Guidelines for Using the Extract Content Activity When Using the PaperVision Capture Integration with Sys.tm


Version: Sys.tm: All Versions, Sys.tm: Flows

Article ID: SYS00001

Guidelines for Using the Extract Content Activity When Using the PaperVision Capture Integration with Sys.tmmain image

Description

This article clarifies how OCR data is handled depending on whether text recognition occurs in PaperVision Capture or within Sys.tm, ensuring the AI Query activity can properly access the text layer.

Summary

The following is only relevant when pushing from and pulling back into PaperVision Capture.

When to Include the Extract Content Activity in a Sys.tm Flow:
When processing files through PaperVision Capture’s Open Text or Nuance Full-Text OCR, those steps should occur before the Sys.tm Flow custom code step. This ensures that PaperVision Capture’s OCR data is pushed to Sys.tm instead of requiring a separate activity to create the data. For the AI Query activity to access that text layer, it must be extracted first by using the Extract Content activity.

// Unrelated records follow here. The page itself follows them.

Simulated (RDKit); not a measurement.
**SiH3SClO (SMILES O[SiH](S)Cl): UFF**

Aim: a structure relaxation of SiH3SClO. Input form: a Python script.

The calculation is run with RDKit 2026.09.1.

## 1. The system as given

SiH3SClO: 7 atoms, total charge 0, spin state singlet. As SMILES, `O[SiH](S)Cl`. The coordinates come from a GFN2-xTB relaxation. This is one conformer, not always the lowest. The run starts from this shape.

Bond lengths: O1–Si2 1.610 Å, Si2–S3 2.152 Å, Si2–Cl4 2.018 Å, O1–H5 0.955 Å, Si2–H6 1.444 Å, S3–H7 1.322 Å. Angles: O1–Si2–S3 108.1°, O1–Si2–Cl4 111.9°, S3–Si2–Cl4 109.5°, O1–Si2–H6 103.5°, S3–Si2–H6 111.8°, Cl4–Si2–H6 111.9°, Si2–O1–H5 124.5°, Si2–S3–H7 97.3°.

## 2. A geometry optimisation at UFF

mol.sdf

When the Extract Content Activity Is Not Needed in a Sys.tm Flow:
If Sys.tm is responsible for creating the searchable documents, the Text Recognition activity should be first step in the Flow. This configuration stores the text layer on the backend automatically, allowing the AI Query activity to access it through the FileIds variable. Within the PaperVision Capture job, the Metadata tab of the custom code step would then use that variable to retrieve the OCR data directly.